Infrastructure’s long economic shadow


February 6, 2013

The topic of our country’s aging infrastructure may seem far removed from our everyday lives, until some lifeline in our own backyard, like the Narrowsburg Bridge or the Skinners Falls Bridge, makes the list of decaying structures in need of emergency repair. In fact, emergency repair is only part of the story.

The news this week that the Narrowsburg Bridge has a new, lower weight limit for safety reasons and will become a one-lane span (at first temporarily and then for years to come until permanent repairs can be made) brings with it questions about what impact this may have on our Upper Delaware communities.

From the river’s headwaters to the mouth of the Delaware Bay, the Delaware River Basin is a driver of economic activity. Its natural capital of forests and farmland, open water and open spaces is valued at more than $10 billion.* This wealth in turn helps generate jobs. In New York State and Pennsylvania alone (not counting New Jersey and Delaware), jobs directly associated with the river basin total more than 160,000 earning $3.3 billion in wages, and jobs indirectly associated with the river basin total more than 194,000 earning $2.6 billion. The river basin has not even reached its full potential for economic growth, but failing infrastructure undermines the possibilities.

For years, the American Society of Civil Engineers (ASCE) has been warning that failures of key structures are becoming more frequent. In 2009, the society gave a “C” to the state of repair of U.S. bridges, and a “D-minus” to the soundness of our roads.

Now, the ASCE has just released a brand new study that examines what deteriorating infrastructure means for America’s economic future. The study, entitled “Failure to Act,” concluded, “The results show that deteriorating infrastructure, long known to be a public safety issue, has a cascading impact on the nation’s economy, negatively affecting business productivity, gross domestic product, employment, personal income and international competitiveness.”

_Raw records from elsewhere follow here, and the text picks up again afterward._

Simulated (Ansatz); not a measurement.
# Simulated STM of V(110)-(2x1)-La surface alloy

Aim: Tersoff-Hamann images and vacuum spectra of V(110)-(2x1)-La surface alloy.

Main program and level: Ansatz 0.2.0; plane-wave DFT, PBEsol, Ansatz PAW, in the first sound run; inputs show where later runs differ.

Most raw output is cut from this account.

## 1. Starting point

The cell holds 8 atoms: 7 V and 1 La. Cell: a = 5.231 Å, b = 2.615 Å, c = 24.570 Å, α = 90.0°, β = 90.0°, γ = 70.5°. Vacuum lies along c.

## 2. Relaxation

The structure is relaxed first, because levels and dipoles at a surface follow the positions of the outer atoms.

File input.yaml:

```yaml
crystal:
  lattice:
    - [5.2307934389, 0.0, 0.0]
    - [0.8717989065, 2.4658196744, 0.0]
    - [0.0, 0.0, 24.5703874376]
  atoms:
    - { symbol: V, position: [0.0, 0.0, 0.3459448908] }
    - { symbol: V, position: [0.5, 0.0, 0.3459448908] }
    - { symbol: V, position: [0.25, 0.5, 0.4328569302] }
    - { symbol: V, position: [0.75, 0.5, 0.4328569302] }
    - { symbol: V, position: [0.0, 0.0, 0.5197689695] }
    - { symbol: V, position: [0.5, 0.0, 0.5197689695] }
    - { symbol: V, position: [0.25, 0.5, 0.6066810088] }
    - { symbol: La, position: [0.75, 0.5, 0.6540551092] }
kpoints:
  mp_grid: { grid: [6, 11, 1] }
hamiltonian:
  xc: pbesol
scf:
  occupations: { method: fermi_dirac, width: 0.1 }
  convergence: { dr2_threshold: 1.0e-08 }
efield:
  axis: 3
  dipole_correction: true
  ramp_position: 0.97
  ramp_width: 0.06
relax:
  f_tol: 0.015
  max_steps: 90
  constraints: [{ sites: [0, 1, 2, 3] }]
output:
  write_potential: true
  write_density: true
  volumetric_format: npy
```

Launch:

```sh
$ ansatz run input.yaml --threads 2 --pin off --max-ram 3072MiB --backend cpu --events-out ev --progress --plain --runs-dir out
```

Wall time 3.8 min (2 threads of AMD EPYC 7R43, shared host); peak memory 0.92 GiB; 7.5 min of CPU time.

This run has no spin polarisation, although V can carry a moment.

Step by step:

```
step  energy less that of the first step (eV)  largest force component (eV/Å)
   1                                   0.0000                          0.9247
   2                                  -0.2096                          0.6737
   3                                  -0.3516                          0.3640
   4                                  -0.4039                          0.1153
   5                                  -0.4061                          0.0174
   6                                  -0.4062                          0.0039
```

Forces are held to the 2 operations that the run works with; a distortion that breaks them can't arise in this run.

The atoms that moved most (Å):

The report looked at infrastructure deficiencies for transportation, water services, energy and electricity, marine ports and airports, and inland waterways. Among its conclusions was this: “By 2020, America’s projected surface transportation infrastructure deficiencies are expected to cost the national economy cumulatively almost $900 billion in Gross Domestic Product (GDP), rising to $2.7 trillion through 2040.” Further, “by 2020, the economy is expected to lose almost 3.5 million jobs, and mounting impacts from underinvestment in infrastructure will result in nearly seven million jobs lost by 2040.”